July 28, 1996

Golden duo stands alone

By TERRY JONES -- Team Sun
LAKE LANIER, Ga. -- They get their own special place on the podium now, Marnie McBean and Kathleen Heddle.
  Alone.
  That's three. Three gold. And three of a kind, if they're that kind, beats any handful of medals any Canadian has held at the Summer Olympics before.
  McBean and Heddle won two gold in 1992 at Barcelona, but they merely were a sidebar to Silken Laumann.
  But after another gold yesterday, McBean and Heddle are Canada's all-time golden girls.
  No Canadian of either sex has won three Summer Games gold medals before. Maybe now when McBean and Heddle go home, the Order of Canada will be waiting. That usually comes with an Olympic gold. But there were six women who won two golds in Barcelona who didn't get honored that way because somebody thought there were too many of them.
  It's not that way today.
  There's Marnie McBean and Kathleen Heddle. And nobody else.
  While McBean and Heddle were disappointed for fellow Canadian rowers Laumann and Derek Porter, both of whom had to settle for silver yesterday, there was justice in McBean and Heddle standing alone, singing the national anthem and watching the flag go up.
  They deserved this day.
  If there is a freeze-frame definition for a will to win, it had to be the look on Heddle's face as she dug down for her final few strokes to hold off the girls from China and the Netherlands.
  It was more ferocious than any linebacker you've ever seen. She sneaked a peak beside her, her head not moving, and that one picture was worth a thousand words and a gold medal.
  "It might have been what Marnie said,'' Heddle said of the voice from the back seat. "I felt like there was nothing left in my tank. Marnie said, `Ten more strokes!' ''
  McBean picked the number out of the air.
  "We couldn't get rid of the Chinese and the Dutch,'' said McBean. "That was worrying me a bit. It felt like we were just hanging on.
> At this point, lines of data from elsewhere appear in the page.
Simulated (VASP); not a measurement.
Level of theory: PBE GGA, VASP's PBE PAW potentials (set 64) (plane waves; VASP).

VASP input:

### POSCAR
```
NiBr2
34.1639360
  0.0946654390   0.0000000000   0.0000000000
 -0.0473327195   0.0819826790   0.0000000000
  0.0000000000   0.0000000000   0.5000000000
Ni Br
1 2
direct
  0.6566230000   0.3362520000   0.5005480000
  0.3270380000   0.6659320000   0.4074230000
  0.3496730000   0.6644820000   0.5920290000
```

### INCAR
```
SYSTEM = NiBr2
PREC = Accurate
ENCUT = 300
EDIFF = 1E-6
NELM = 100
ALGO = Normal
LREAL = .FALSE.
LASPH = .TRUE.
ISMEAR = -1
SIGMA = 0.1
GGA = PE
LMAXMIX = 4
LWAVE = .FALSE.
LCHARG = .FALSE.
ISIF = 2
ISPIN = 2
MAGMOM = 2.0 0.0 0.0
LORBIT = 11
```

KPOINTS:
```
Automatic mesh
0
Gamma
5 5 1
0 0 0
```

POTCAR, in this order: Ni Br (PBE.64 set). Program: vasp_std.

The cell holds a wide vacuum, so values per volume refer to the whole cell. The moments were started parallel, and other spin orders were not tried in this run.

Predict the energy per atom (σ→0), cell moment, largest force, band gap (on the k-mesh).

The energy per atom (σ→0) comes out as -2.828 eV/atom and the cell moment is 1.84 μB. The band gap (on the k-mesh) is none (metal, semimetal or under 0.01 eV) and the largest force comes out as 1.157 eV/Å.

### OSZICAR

  "I was a stroke and a half through (the finish line) before I realized it. My first thought was that it was over. My second thought was that it hurt.''
  You watch them row and you wonder where they find the joy. There are few athletes in the world who work harder than these two and their teammates, rowing three times a day almost every day. And when it's over, they don't have the strength even to smile.
  They saved that for the podium.
  "I enjoyed it this time,'' said Heddle. "This time, when they played the national anthem, we could hear each other sing.
  "In Barcelona they cut our anthem off half way. Not today.''
  McBean said they wanted to make sure they smelled the flowers this time, because four years ago they forgot.
  "I made sure I paid attention to more,'' is how McBean put it.
  Still, circumstances forced them to stay in control of their focus. After they won, they had to go back out on the water to practise for the fours final today. They didn't make it to the interview tent till two hours later.
  "I want to go have a nap,'' said McBean.
  The two almost refused to play into their own story line.
  "What is a gold medal?'' asked McBean.
  It's something you put in a drawer, the two suggested, neither wearing a medal around her neck, having stuffed them into equipment bags an hour earlier.
  Both insist they don't row for gold.
  And McBean didn't convince Heddle to come out of retirement two years ago "for things historical,'' as Heddle put it.
  "What we were trying to accomplish was very personal," Heddle said. "Maybe it'll be great four years from now when we look back and wonder what Canadian can do it next.''
  McBean doesn't know about her own future, but she can't see herself begging Heddle for another comeback in two years.
  "I'm not that stupid,'' said McBean. After all, it took Rowing Canada forever to get the pair together in the first place, because, as McBean said, "I was too loud, she was too quiet.''
  They're still the Odd Couple. But now their names have been welded together with gold for the ages.